I-Team: 'Green on blue' attacks in Afghanistan

Chuck Goudie Image
Wednesday, August 6, 2014
I-Team: Green on blue attacks in Afghanistan
General Harold Greene is the latest victim killed in Afghanistan by what the I-Team calls "green on blue" attacks.

CHICAGO (WLS) -- For the first time since Vietnam, an American Army general was killed by the enemy on Tuesday. The latest victim in Afghanistan was killed by what the I-Team calls "green on blue" attacks.

"Green on blue" is the name given to Afghan security or soldiers who fire on American and coalition forces in Afghanistan.

On Tuesday night, the I-Team uncovers the tale of two soldiers who were caught in the crossfire: one of the early victims in 2010, a U.S. Marine from northwest Indiana, and the most recently, on Tuesday, a two-star Army general who is the highest ranking American killed in Afghanistan or Iraq.

Army Major General Harold Greene, two stars, 55 years old, was killed Tuesday at an Afghan officers training facility 11 miles outside Kabul. A gunman dressed as Afghan military, opened fire on Greene and those with him. At least 15 were left wounded, including a German general and two Afghan generals.
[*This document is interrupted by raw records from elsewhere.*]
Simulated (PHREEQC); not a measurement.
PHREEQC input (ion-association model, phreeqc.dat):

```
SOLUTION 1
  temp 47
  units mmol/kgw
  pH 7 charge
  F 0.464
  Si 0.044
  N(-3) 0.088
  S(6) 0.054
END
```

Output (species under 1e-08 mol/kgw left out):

Greene recently became a two-star general, and was a logistics and engineering specialist on his first combat mission. He is the highest-ranked officer killed in combat since 1970 in the Vietnam War. He leaves behind a family in Virginia.

Illinois Sen. Mark Kirk, a former military intelligence officer, says the enemy will take this as a trophy killing.

"Pretty shocking to lose a division commander," said Sen. Kirk. "A death like this is a big propaganda victory for the Taliban."

"Afghanistan is still a war zone so it's impossible to eliminate, completely eliminate, that threat, especially in a place like Afghanistan," said Rear Admiral John Kirby, Pentagon spokesman.

The green on blue threat peaked in 2012 with 44 attacks by turncoat Afghans that left more than 60 coalition soldiers dead. That year, green on blue assaults accounted for 15 percent of all coalition deaths in Afghanistan.

Marine Josh Birchfield of Westville, Ind., was one of the early green on blue deaths.

The 24-year-old lance corporal was on patrol in the Helmand province of southern Afghanistan when he was shot in the head. The Department of Defense said only that Birchfield was killed while supporting combat operations. In e-mails to the I-Team, Birchfield's fellow Marines said that he was killed by Afghan security guards paid by the Pentagon to protect a road paving project.

The I-Team also learned that the guard who shot and killed Birchfield had been using opium, the cash crop of that province.

Military experts say drug use is a common thread of the green on blue threat in Afghanistan. But the major problem is the Afghan culture itself.

"If you can't trust the soldiers that you're training then there is a significant issue to overcome," said David Benson, University of Chicago.

Benson is a fellow at the University of Chicago Project on Security and Terrorism. He is also a former Army intelligence officer in Iraq.

ABC7's Chuck Goudie asks: "Are we at the point where we can trust anybody over there?"

"Well, there's a somewhat ethnocentric saying that says 'you can't buy an Afghan but you can rent them.' That's way of saying it's difficult to trust people in such a fluid environment," said Benson.

Benson says Tuesday's attack will disrupt daily life for the American military in Afghanistan as the perceived threat level intensifies. The shooter in this incident was killed by so-called guardian angels who are trained to take down rogue Afghan shooters. That is one of the precautionary tactics imposed by U.S. commanders last year that has reduced the green on blue threat.